Boundary node http response headers

Nope. They block the header for some reason.

I thought every boundary node (that every request must go through) runs icx-proxy. Can you clarify what you mean by a “regular IC subdomain”?

I think @lastmjs is referring to boundary nodes, whereas I think @skilesare is saying that Origyn is running their own instance of icx-proxy somewhere.

Yes. This is what I mean. Although I still have confusion as to if when we run icx proxy and point to ic0.app if we are ourselves using a boundary node. are we proxying to a proxy?

Which command line flags do you use when calling icx-proxy?

I assume --dns-alias, hopefully not --fetch-root-key, but what do you provide to --address?

–replica “https://ic0.app” --address 0.0.0.0:5000

Sorry, yes, I meant --replica, not --address.

Now I’m really confused :thinking:

My understanding is that the DNS record for ic0.app points to IP addresses of boundary nodes (the closest one by geographical proximity).

I didn’t know you could bypass a BN.

I don’t know that you can…that is what I’m asking. I don’t know that I’m bypassing it. What I do know is that if I use my own proxy then the chunk requests aren’t stripped off.

on use of icx-proxy:

The requests which are CBOR encoded do not go through icx-proxy.
HTTP requests are not CBOR encoded and require protocol conversion from http<>cbor. This conversion is the main is done job of the icx-proxy. icx-proxy’s services can be invoked on the boundary node or the service worker. You can run any number for reverse proxies in serial, adding value add services. @skilesare is using his own icx-proxy in proxy mode to serve content but from a different domain nft.origyn

Let’s list down the type of requests handled by the Internet computer IC and go through the paths taken by the requests.

Invariant: canisters ultimately understand only CBOR[1] encoded requests. Talking to them using any other protocol requires marshaling and unmarshaling to and from that protocol Ex. http<>cbor

Types of requests

1. CBOR encoded requests. (No ICX proxy)

 These requests interact with the canisters by sending an HTTP POST request to REST endpoints of the from

  http://<canisterid>.ic0.app/canisterid/api/v2/[*call | query*]

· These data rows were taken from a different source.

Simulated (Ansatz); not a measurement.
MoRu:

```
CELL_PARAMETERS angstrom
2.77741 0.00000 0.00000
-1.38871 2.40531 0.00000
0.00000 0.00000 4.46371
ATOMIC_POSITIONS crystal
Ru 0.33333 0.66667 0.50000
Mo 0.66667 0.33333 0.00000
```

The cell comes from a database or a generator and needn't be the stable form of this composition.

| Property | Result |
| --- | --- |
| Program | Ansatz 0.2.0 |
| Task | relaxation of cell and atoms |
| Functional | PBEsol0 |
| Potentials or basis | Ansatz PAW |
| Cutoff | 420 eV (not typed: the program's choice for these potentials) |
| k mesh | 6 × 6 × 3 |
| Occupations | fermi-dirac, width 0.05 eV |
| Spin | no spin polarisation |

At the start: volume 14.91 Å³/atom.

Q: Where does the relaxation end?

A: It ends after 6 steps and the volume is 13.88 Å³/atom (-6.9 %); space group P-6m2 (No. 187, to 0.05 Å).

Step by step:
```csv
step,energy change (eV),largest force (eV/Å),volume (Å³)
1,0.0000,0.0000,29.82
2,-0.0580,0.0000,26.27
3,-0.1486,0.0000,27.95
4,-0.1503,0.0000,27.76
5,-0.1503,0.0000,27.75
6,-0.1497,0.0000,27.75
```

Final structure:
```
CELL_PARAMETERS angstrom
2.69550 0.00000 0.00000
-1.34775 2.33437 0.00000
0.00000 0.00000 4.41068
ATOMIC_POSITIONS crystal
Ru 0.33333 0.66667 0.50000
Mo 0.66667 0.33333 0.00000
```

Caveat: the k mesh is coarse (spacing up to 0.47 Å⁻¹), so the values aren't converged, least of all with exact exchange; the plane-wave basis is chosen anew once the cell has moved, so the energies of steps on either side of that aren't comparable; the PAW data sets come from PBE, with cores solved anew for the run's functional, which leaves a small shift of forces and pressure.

These requests originate from stand-alone NON-browser clients like dfx & quill which use the underlying agent-rs or agent-js libraries. Handling these requests is relatively simple. A HTTP put request with CBOR encoded data a request body is sent to the closet boundary nodes resolved by ic0.app. The boundary node forwards the message to the destination replica. Thus in this path, there is NO need for icx-proxy to be invoked by the boundary node routing infra as the request/response is already in the IC native CBOR format.

2. Non-CBOR encoded request. (ICX proxy or service worker path)

You can interact with canisters using any legacy protocol. One of the protocols is HTTP/s. HTTP request looks like text blocks of the form

GET /index.html HTTP/1.1
Host: www.<canisterid>.ic0.app/

Such HTTP requests originate from browsers. Now the HTTP request above has to be converted to CBOR before sending it to the replica (see invariant above), and the CBOR response has to be marshaled back into the HTTP response on its way back to the browser. These non-CBOR requests are further categorized into 2 types.

2.a Non-CBOR plain request Example https://canisterid.ic0.app/index.html

These plain non-CBOR (aka HTTP requests) are intercepted in the browser itself by the service worker. The service worker converts them CBOR and then the CBOR request is handed to the boundary nodes. After this, the path for the request is the same as CBOR requests.

2.b Non-CBOR raw request Example https://canisterid.raw.ic0.app/index.html

These non-CBOR requests bypass the service worker and onto the boundary node as HTTP requests. Here the boundary node handles the CBOR<>HTTP conversion by employing a locally run icx-proxy. That is each boundary node is locally running a icx-proxy.

Other interesting interactions.

IC local development uses an icx-proxy that routes requests to the locally run replica. Here locally mean the developers laptop :slight_smile:

@skilesare scenario - Any of the above-mentioned paths can be augmented by placing yet another icx-proxy in front of the boundary nodes.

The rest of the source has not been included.